Ab urbe condita
Titus Livius (Livy)
Livy. History of Rome, Volumes 1-2. Roberts, Canon, Rev, translator. London, New York: J. M. Dent and Sons; E. P. Dutton and Co., 1912.
The majority of the captives belonged to the Hernici and Latins, not men of the plebeian class, who might have been regarded as only mercenaries, they were found to include some of the principal men of their fighting force, a clear proof that those States had formally assisted the enemy. Some were also recognised as belonging to Circeii and to the colony at Velitrae.
They were all sent to Rome and examined by the leaders of the senate; they gave them the same replies which they had made to the Dictator, and disclosed without any attempt at evasion the defection of their respective nations.
The[*](The Proceedings against Manlius.) Dictator kept his army permanently encamped, fully expecting that the senate would declare war against those peoples. A much greater trouble at home, however, necessitated his recall. The sedition which, owing to its ringleader's work, was exceptionally alarming, was gaining strength from day to day.
For to any one who looked at his motives, not only the speeches, but still more the conduct of M. Manlius, though ostensibly in the interest of the people, would have appeared revolutionary and dangerous.

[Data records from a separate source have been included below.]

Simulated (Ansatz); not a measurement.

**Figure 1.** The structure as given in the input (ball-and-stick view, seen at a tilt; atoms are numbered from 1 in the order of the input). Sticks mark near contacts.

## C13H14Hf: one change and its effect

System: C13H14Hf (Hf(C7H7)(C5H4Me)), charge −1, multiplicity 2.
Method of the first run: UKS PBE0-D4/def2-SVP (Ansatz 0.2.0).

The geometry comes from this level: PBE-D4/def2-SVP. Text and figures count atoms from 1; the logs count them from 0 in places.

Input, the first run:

When he saw a centurion, a distinguished soldier, led away as an adjudged debtor, he ran into the middle of the Forum with his crowd of supporters and laid his hand on him. After declaiming against the tyranny of patricians and the brutality of usurers and the wretched condition of the plebs he said:
“It was then in vain that I with this right hand saved the Capitol and Citadel if I have to see a fellow-citizen and a comrade in arms carried off to chains and slavery just as though he had been captured by the victorious Gauls.” Then, before all the people, he paid the sum due to the creditors, and after thus freeing the man by “copper and scales,” sent him home.
The released debtor appealed to gods and men to reward Manlius, his deliverer and the beneficial protector of the Roman plebs. A noisy crowd immediately surrounded him, and he increased the excitement by displaying the scars left by wounds he had received in the wars against Veii and the Gauls and in recent campaigns.
“Whilst,” he cried, “I was serving in the field and whilst I was trying to restore my desolated home,
I paid in interest an amount equal to many times the principal, but as the fresh interest always exceeded my capital, I was buried beneath the load of debt.
It is owing to M. Manlius that I can now look upon the light of day, the Forum, the faces of my fellow-citizens; from him I have received all the kindness which a parent can show to a child; to him I devote all that remains of my bodily powers, my blood, my life. In that one man is centred everything that binds me to my home, my country, and my country's gods.”
The plebs, wrought upon by this language, had now completely espoused this one man's cause, when another circumstance occurred, still more calculated to create universal confusion.
Manlius brought under the auctioneer's hammer an estate in the Veientine territory which comprised the principal part of his patrimony — “In order,” he said, “that as long as any of my property remains, I may prevent any of you Quirites from being delivered up to your creditors as judgment debtors.” This roused them to such a pitch that it was quite clear that they would follow the champion of their liberties through anything, right or wrong.